Level Up Your Sales Battle Card with Product Marketing

As a product marketer, enabling your sales team is like preparing for a mountain expedition. You have to know the product you need to sell—or the mountain you’re trying to scale—so well that you can foresee questions ahead of time. With that product knowledge, you have to equip your crew with the right tools and map out the many possible paths to the summit.

It goes without saying mountain expeditions and sales engagements can be complicated. But what if there was a way to put the odds of closing a deal in your team’s favor?

Just as product marketing should lead and inform sales enablement, sales battle cards—a core tool used in sales enablement—should be product-led. And battle cards informed by product marketing can level up how you empower your sales teams.

What Are Battle Cards?

Battle cards are one common way product marketers enable their sales teams. They provide a high-level overview of what people need to know about the product or service being sold, typically in a static form like a PDF or slide deck.

You can think of battle cards like the cheat sheets you may have been allowed on college exams. You could cram every detail possible into your 3×5 index card. But the most successful cheat sheets provide a summary: the at-a-glance reminders you need to trigger your thinking on the fly.

The same principle can be applied to battle cards and the salespeople who use them. Battle cards are most often used during, if not immediately before, sales conversations. That way, when a prospect asks a tricky question about a competitor and what makes your product different, your sales team can have a set of responses ready to go and feel more confident in the moment.

Battle cards created with product marketing in mind go a step further, too. They re-emphasize key information about your product’s features and benefits and how to best communicate those details to the right audience.

Why You Need Them

In an ideal world, we’d all have enough foresight to predict what happens next with our sales process. But this simply isn’t possible and is becoming more complicated as digital sales cycles let companies transcend geographies, time zones, and cultures in ways teams may have never experienced before.

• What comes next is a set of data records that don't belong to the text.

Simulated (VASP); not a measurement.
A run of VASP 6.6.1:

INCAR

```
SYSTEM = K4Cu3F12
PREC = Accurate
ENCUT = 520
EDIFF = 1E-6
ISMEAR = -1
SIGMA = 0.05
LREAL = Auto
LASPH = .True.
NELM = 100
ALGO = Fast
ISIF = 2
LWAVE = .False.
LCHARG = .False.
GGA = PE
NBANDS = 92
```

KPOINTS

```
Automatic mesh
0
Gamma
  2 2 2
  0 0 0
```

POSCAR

Anchoring your sales engagements around a battle card can introduce more control. If you see your battle card as an agreed-to playbook that’s informed by experience and the goals of your organization, your sales team will gain the foundation they need to support better decisions in the moment. That foundation can help your sales team work smarter, get in front of the right customers, and generate more revenue for your business.

How To Level Them Up

How teams use battle cards isn’t new. But the way we build battle cards has evolved, and rightfully so.

Go back to our exam cheat sheet comparison. In a world where remote sales meetings are the norm, you don’t have to limit yourself to a single, discrete page. Depending on what you’re selling, it can help to have several slides ready to scroll through while you take prospect calls.

You must have a keen understanding of your product to level up your sales battle card. To get there, you have to start by asking the right questions. Here are a few to start you off:

  • What factors in the market are affecting your sales process? Offer context and set the scene.
  • What are some common challenges that face your sales team? What solutions have worked?
  • What are your differentiators? Why should a prospect choose you over someone else?
  • What is your product’s position in the market?
  • What questions should your team ask sales prospects that can create opportunities to share how your product stands out in the market?
  • What are some reasons why people DON’T buy your product/service? And what should your sales team say if these reasons emerge in a conversation?

You’ll also need to ask yourself some tactical questions about who on your team will need and use the battle cards. A few examples:

  • Where do sales battle cards work for your team? Why?
  • Where do sales battle cards NOT work for your team? Why?
  • Who on your team will be most supported by a sales battle card? Why?
  • What alternative tools could we use if a sales battle card isn’t the best option?

In addition to answering these core questions, be sure to learn, then live out, best practices for keeping your battle card useful. As markets evolve, your battle card should be continuously updated to reflect new competitors and changes to your product.

Today’s sales battle cards should also reflect your brand. They should be delightful and reinforce what your brand stands for because you have much more flexibility than the printed page. Doing so can give your sales team confidence in the grander vision & presence of your company, and can put the battle card’s talking points into perspective.

Summary

While an old tool, sales battle cards still serve a critical purpose in sales enablement today. Just be sure to keep them relevant by embracing the product marketing perspective, and by leveraging new tools that capture the complexity of sales conversations in today’s digital landscape.